“It’s a matter of putting yourself in the shoes of each and every customer.”
As the UK populace continues to age, HSBC UK is making sure it adapts in line with the needs of its customers. “We need to ensure that we remain relevant and proactive in bringing tailored customer support and ongoing product design to the forefront of our thinking,” Mike Finnegan of HSBC UK says. “Today there are over three million people in the UK aged over 80, moving to around five million by 2030. As a result, we’re making sure that we’re offering flexible support to all our customers, in the most inclusive way possible.” HSBC UK’s approach to protecting customers in vulnerable circumstances is based around two central tenets. Firstly, that anybody at any time could become considered vulnerable. Secondly, ensuring that all customers have multiple channels of choice available to them, including its branch network, UK contact centre and digital platforms.
“It’s not one size fits all,” Finnegan explains. “It’s having the ease, speed and certainty of a digital proposition, but also having this teamed with the empathy of human intervention, interface and support – across all customer journeys.
HSBC UK ensures its employees are up-skilled around vulnerability awareness and are given the tools to have quality conversations with customers who could be considered vulnerable through any number of reasons, such as ill health, certain life events and limited financial capability.
HSBC UK has launched a number of initiatives to promote an age-friendly environment. “We launched a voice ID service and we’ve now found that customers living with dementia in particular find that facility very supportive,” Finnegan outlines. “For visually impaired customers we have a range of accessible aids including talking ATMs, large print communications and audio facilities. The Chip and Signature card is great for customers that may have difficulty when remembering their PIN number.

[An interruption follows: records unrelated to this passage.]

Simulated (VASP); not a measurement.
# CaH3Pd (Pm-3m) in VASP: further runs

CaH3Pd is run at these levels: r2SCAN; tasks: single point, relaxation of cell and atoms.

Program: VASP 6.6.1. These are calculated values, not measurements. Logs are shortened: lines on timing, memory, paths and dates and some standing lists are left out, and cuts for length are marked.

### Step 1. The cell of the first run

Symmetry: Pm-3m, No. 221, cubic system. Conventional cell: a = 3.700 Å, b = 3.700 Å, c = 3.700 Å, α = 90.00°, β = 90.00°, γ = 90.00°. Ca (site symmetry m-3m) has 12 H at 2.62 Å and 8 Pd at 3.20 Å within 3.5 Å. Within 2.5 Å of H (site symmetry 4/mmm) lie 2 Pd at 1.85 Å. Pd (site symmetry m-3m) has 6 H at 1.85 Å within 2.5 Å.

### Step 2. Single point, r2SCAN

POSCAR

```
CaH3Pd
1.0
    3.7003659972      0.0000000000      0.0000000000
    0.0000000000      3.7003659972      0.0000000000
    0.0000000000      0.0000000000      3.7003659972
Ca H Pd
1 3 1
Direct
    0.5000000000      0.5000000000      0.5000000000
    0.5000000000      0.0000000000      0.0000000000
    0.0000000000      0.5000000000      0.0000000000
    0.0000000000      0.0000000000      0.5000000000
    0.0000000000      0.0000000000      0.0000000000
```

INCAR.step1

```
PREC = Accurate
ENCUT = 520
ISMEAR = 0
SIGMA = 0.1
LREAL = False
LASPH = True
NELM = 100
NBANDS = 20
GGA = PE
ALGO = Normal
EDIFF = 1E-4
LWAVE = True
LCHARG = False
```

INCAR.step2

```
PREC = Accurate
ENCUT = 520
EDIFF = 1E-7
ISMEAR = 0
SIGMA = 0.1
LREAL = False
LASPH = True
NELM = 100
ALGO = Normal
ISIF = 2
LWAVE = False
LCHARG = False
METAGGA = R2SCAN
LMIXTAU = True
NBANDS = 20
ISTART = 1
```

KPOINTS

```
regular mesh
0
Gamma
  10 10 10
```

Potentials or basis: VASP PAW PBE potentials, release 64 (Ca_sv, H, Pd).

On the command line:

In 2016, the bank partnered with Alzheimer’s Society and Alzheimer Scotland, to create a “dementia-friendly business”. The charity worked with the bank to provide insight, which helped create a new service to support customers living with dementia. This service allows customers living with dementia to maintain their independence by having access to a debit card to use in places such as shops and restaurants, as well as being able to use it to withdraw cash at ATMs. But with the peace of mind that a legal third party will retain control of their financial arrangements. The charity also provided insight on premises design. The black welcome mat on HSBC UK branch floors can sometimes be perceived as a large gap, for example. “They’ve made us better bankers, and made us better people as well” Finnegan says.
HSBC UK is also working to help families and individuals providing financial care, through third-party access on their bank account. “The person acting as a carer can have a separate debit card with a separate PIN, and be able to help manage the finances of the individual within their care.” Finnegan outlines.
Vulnerability is not a term attributed to just those with health conditions or old age at HSBC UK. In particular, the bank is supporting customers who have lower levels of financial capability. “When we provide nudges and prompts to our customers, be it digital or face-to-face, it must be both suitable for the customer and adding value at all times. For example, helping customers to budget and to plan; to express expenditure and income and to have different saving and spending pots for different life stages. It’s also important for us to continue to educate our customers on services available to them such as a rounding-up facility available through our mobile app”, says Finnegan.
HSBC does not have a standardised approach for all customers here: “It’s a matter of putting yourself in the shoes of each and every customer”, Finnegan says.
To summarise, HSBC UK is on a journey to ensure that all products and services are accessible, regardless of people’s individual circumstances. Finnegan concludes: “It’s only by listening to our customers that we are able to improve the services that we provide.”